1.0.2 • Published 2 years ago

js-network-stats v1.0.2

Weekly downloads
-
License
MIT
Repository
github
Last release
2 years ago

js-network-stats

A nodejs micro-package to help calculating stats for network graphs.

It uses JSNetworkX to generate metrics about a network graph. The original use case is for a serveless function so think of this as a batch operation to generate metrics on demand.

Usage

import {getNetworkStats} from 'js-network-stats'
const myStats = getNetworkStats(edge_data, feature, options)

Where

  • edge_data - an array of edge objects with the format {source:"A", target:"B"}
  • feature - an array of strings describing the desired features to extract
  • options - an object with options.
    • options.verbose - boolean - toggles console output
    • options.maxIter - number - max number of iterations for eigenvector calculation.

Example

const edge_data = [
    { source: "id1", target: "id2" },
    { source: "id2", target: "id3" },
    { source: "id3", target: "id1" },
];
const stats = getNetworkStats(edge_data, null, { verbose: true });
console.log("stats", stats);
//outputs...
stats [
  {
    id: 'id1',
    eigenvector: 0.5773502691896257,
    betweenness: 0,
    clustering: 1,
    cliques: 1,
    degree: 2,
    modularity: 0
  },
  {
    id: 'id2',
    eigenvector: 0.5773502691896257,
    betweenness: 0,
    clustering: 1,
    cliques: 1,
    degree: 2,
    modularity: 1
  },
  {
    id: 'id3',
    eigenvector: 0.5773502691896257,
    betweenness: 0,
    clustering: 1,
    cliques: 1,
    degree: 2,
    modularity: 2
  }
]

Features

The second parameter of getNetworkStats expect an array of strings. These are the features you want to extract:

eigenvector

In graph theory, eigenvector centrality (also called eigencentrality or prestige score1) is a measure of the influence of a node in a network. Relative scores are assigned to all nodes in the network based on the concept that connections to high-scoring nodes contribute more to the score of the node in question than equal connections to low-scoring nodes. A high eigenvector score means that a node is connected to many nodes who themselves have high scores.

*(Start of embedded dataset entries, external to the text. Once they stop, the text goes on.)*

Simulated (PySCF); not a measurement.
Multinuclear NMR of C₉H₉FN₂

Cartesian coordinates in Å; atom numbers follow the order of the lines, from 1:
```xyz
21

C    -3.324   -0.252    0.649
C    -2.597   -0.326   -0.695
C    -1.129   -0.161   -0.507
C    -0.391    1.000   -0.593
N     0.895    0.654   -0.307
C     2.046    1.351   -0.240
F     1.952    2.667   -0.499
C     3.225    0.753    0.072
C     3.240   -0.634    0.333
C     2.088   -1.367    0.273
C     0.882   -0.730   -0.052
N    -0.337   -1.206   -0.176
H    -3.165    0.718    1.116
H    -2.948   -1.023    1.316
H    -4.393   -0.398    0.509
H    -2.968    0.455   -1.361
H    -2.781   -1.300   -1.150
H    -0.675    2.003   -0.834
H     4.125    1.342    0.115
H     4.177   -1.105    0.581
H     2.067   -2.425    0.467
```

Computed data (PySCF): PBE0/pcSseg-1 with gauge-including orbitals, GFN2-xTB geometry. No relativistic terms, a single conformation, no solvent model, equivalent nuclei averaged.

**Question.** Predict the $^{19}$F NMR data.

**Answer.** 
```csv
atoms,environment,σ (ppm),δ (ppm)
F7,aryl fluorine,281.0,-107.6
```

Eigenvector centrality computes the centrality for a node based on the centrality of its neighbors. The eigenvector centrality for node $i$ is $$Ax = \lambda x$$ where $A$ is the adjacency matrix of the graph G with eigenvalue $\lambda$. By virtue of the Perron-Frobinus theorem, there is a unique and positive solution if $\lambda$ is the largest eigenvalue associated with the eigenvector of the adjacency matrix A.

modularity

Communities are groups of nodes within a network that are more densely connected to one another than to other nodes. Modularity is a metric that quantifies the quality of an assignment of nodes to communities by evaluating how much more densely connected the nodes within a community are compared to how connected they would be, on average, in a suitably defined random network.

The script uses Louvain community detection algorithm to sort related nodes with different modularities. The function returns an integer for each node and all the nodes with the same modularity are part of the same community. The Louvain method of community detection is an algorithm for detecting communities in networks that relies upon a heuristic for maximizing the modularity.

betweenness

Betweenness centrality represents the degree to which nodes stand between each other. The script computes the shortest-path betweenness centrality for nodes. The betweenness centrality of a node v is the sum of the fraction of all-pairs shortest paths that pass through v: $$ cB(v) =\sum{s,t \in V} \frac{\sigma(s, t|v)}{\sigma(s, t)} $$ where V is the set of nodes, is the number of shortest $(s, t)$ paths, and $\sigma(s, t|v)$ is the number of those paths passing through some node v other than $s, t$. If $s = t$, $\sigma(s, t) = 1$, and if $v \in {s, t}$, $\sigma(s, t|v) = 0$.

clustering

For unweighted graphs the clustering of each node u is the fraction of possible triangles through that node that exist: $$c_u = \frac{2 T(u)}{deg(u)(deg(u)-1)}$$ where $T(u)$ is the number of triangles through node u and $deg(u)$ is the degree of $u$.

cliques

Maximal cliques are the largest complete subgraph containing a given node. The largest maximal clique is sometimes called the maximum clique.

degree

The node degree is the number of edges adjacent to the node. The weighted node degree is the sum of the edge weights for edges incident to that node.